A reclassification within investing activities in the Consolidated Statement of Cash Flows between Property, plant and equipment additions, net of equity AFUDC* and Contributions and advances for construction costs of $30.5 million and $32.4 million for the years ended December 31, 2013 and 2012, respectively, has been made to correct the 2013 and 2012 presentations to conform to the 2014 presentation.

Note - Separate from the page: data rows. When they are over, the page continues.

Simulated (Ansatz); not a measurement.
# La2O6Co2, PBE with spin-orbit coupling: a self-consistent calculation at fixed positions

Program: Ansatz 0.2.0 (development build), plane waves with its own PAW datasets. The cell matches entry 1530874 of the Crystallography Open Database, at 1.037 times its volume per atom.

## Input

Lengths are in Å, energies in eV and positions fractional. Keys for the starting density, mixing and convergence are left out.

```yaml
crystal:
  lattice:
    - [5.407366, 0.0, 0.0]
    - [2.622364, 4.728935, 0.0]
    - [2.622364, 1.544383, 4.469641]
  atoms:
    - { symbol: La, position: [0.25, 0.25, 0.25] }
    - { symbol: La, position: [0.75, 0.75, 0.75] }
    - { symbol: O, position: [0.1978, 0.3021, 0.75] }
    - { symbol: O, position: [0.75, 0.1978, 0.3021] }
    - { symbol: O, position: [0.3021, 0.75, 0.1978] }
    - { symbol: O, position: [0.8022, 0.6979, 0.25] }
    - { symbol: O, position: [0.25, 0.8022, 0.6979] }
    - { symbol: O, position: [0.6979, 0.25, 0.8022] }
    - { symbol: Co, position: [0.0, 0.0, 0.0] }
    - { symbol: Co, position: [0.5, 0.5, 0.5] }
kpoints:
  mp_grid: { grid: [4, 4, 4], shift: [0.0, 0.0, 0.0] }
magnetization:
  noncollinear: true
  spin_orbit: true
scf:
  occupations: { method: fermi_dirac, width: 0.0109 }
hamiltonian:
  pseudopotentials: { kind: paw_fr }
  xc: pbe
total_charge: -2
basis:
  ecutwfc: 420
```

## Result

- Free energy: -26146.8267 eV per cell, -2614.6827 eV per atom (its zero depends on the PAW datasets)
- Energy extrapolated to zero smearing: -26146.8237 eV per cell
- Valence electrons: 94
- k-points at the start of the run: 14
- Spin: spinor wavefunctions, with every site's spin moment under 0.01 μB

Principles of Consolidation
The consolidated financial statements include our accounts and the accounts of the subsidiaries we control. Companies in which we and our subsidiaries own 20 percent to 50 percent of the voting common stock or otherwise exercise significant influence over operating and financial policies of the company are accounted for under the equity method. The equity method investments as of December 31, 2014 and December 31, 2013 consist of Cardinal Pipeline Company, LLC (Cardinal) with ownership interest of approximately 45 percent and Pine Needle LNG Company, LLC (Pine Needle) with ownership interest of 35 percent. We received distributions associated with our equity method investments totaling $9.1 million, $11.5 million, and $14.3 million in 2014, 2013 and 2012, respectively. Included in the distributions are $2.3 million, $1.4 million and $11.3 million return of capital in 2014, 2013 and 2012, respectively. We made capital contributions to Cardinal related to Cardinal’s expansion project totaling $5.8 million in 2012.
Use of Estimates
The preparation of financial statements in conformity with U.S. generally accepted accounting principles (GAAP) requires management to make estimates and assumptions that affect the amounts reported in the consolidated financial statements and accompanying notes. Actual results could differ from those estimates. Estimates and assumptions which, in the opinion of management, are significant to the underlying amounts included in the financial statements and for which it would be reasonably possible that future events or information could change those estimates include: 1) revenues subject to refund; 2) litigation-related contingencies; 3) environmental remediation obligations; 4) impairment assessments of long-lived assets; 5) depreciation; and 6) asset retirement obligations.
Revenue Recognition
Revenues for transportation of gas under long-term firm agreements are recognized considering separately the reservation and commodity charges. Reservation revenues are recognized monthly over the term of the agreement regardless of the volume of natural gas transported. Commodity revenues from both firm and interruptible transportation are recognized in the period transportation services are provided based on volumes of natural gas physically delivered at the agreed upon delivery point. Revenues for the storage of gas under firm agreements are recognized considering separately the reservation, capacity, and injection and withdrawal charges. Reservation and capacity revenues are recognized monthly over the term of the agreement regardless of the volume of storage service actually utilized. Injection and withdrawal revenues are recognized in the period when volumes of natural gas are physically injected into or withdrawn from storage.
In the course of providing transportation services to customers, we may receive different quantities of gas from shippers than the quantities delivered on behalf of those shippers. The resulting imbalances are primarily settled through the purchase and sale of gas with our customers under terms provided for in our FERC tariff. Revenue is recognized from the sale of gas upon settlement of the transportation and exchange imbalances (See Gas Imbalances in this Note).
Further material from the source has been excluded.